Albion Monitor /News

New Ozone Hole Over Chile, Argentina

by Gustavo Gonzalez

Diameter of more than 400 square miles
(IPS) SANTIAGO -- The widespread thinning of the ozone layer, exclusively an Antarctic phenomenon, has now spread to Chile and Argentina.

Scientists from the Federico Santa Maria Technical University (UTFSM) of the Chilean port of Valparaiso, 120 kilometers west of Santiago, detecting an unusual thinning of the ozone layer in the central and southern zone of Chile in early April.

Luis Da Silva and Christian Stehr, in charge of the UTFSM Ozone Project, told the Chilean daily El Mercurio that reports on April 5 indicated this "hole" had now reached a diameter of more than a thousand square kilometers.

The area affected stretches from Santiago to Puerto Aisen, some 1,500 kilometers south of the capital, reaching from the Pacific to the Atlantic, obviously covering the same latitudes of Argentina.

Satellite measurements have on several occasions detected extensions of the "hole" towards areas in the far south of Argentina and Chile, but these measurements are unprecedented
The Project is part of an international network to measure this gas throughout the Southern Cone of Latin America in order to analyze information sent from the satellites by Internet.

Ozone is naturally abundant in the stratosphere, at an altitude of 25,000 to 50,000 meters, filtering the sun's harmful ultraviolet rays. The weakening of the ozone layer over the Antarctic as a result of the build-up of ozone-eating chemicals concentrated in the atmosphere has been of growing concern since the 1980s.

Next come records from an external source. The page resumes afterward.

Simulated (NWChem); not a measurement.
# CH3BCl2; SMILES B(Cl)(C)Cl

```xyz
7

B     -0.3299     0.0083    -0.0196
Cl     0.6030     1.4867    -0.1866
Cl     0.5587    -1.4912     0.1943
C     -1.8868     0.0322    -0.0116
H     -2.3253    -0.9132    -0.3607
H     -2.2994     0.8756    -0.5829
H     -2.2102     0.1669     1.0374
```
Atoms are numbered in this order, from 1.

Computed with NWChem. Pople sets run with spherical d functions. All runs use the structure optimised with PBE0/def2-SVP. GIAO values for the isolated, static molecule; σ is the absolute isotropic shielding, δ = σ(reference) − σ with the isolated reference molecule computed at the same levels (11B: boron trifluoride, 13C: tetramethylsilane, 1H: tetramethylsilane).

On September 16, 1987, the international community accepted the Montreal Protocol, which came into effect on January 1, 1989, with the aim of gradually reducing the use of chlorofluorocarbons (CFCs) and other such gases.

The application of the protocol has meant that CFC emissions, 80 percent of which come from the industrialized countries, have been stabilized, although the biggest reductions in ozone levels will occur between now and the year 2015.

Experts warned the last years of the century would be "the most critical" for the ozone layer, because of the long established accumulation of CFCs in the stratosphere.

Emissions of these compounds move towards the earth's poles where they become active due to a combination of low temperatures and the first solar radiation of the spring.

The ozone "hole" over the Antarctic south pole increases in size between September and October each year, reaching unprecedented dimensions of 8 million square miles during 40 days in 1995.

In September 1996, the NASA Earth Probe and Adeos satellites registered another critical moment, when the ozone measurements reached 204 Dobson Units (DU). Stehr explained that 100 DU means only a millimeter of ozone thickness, and less than 220 units presents risks for human beings due to the ultraviolet radiation.

The ozone hole, an oval weakness in the atmosphere, reached the Magallanes region in the southernmost tip of Chile in September 1996.

The satellite measurements have on several occasions detected extensions of the "hole" towards areas in the far south of Argentina and Chile, including the Falkland Islands.

But the episode of September 1996 was even worse as the volume of ozone over the town of Punta Arenas, capital of the Magallanes region, were only 204 DU, a thickness only normally measured in the most polar areas.

However, the present hole, registered on April 5 this year, is no mere extension or displacement of the same phenomenon as is seen each Antarctic spring.

Da Silva and Stehr told "El Mercurio" the NASA satellites had already detected this new thinning on previous occasions, but that it had never reached the extent of 204 DU before.

The UTFSM scientists said they need to keep the phenomenon under observation because of the risk presented by high levels of ultraviolet radiation over the most heavily populated areas of Chile.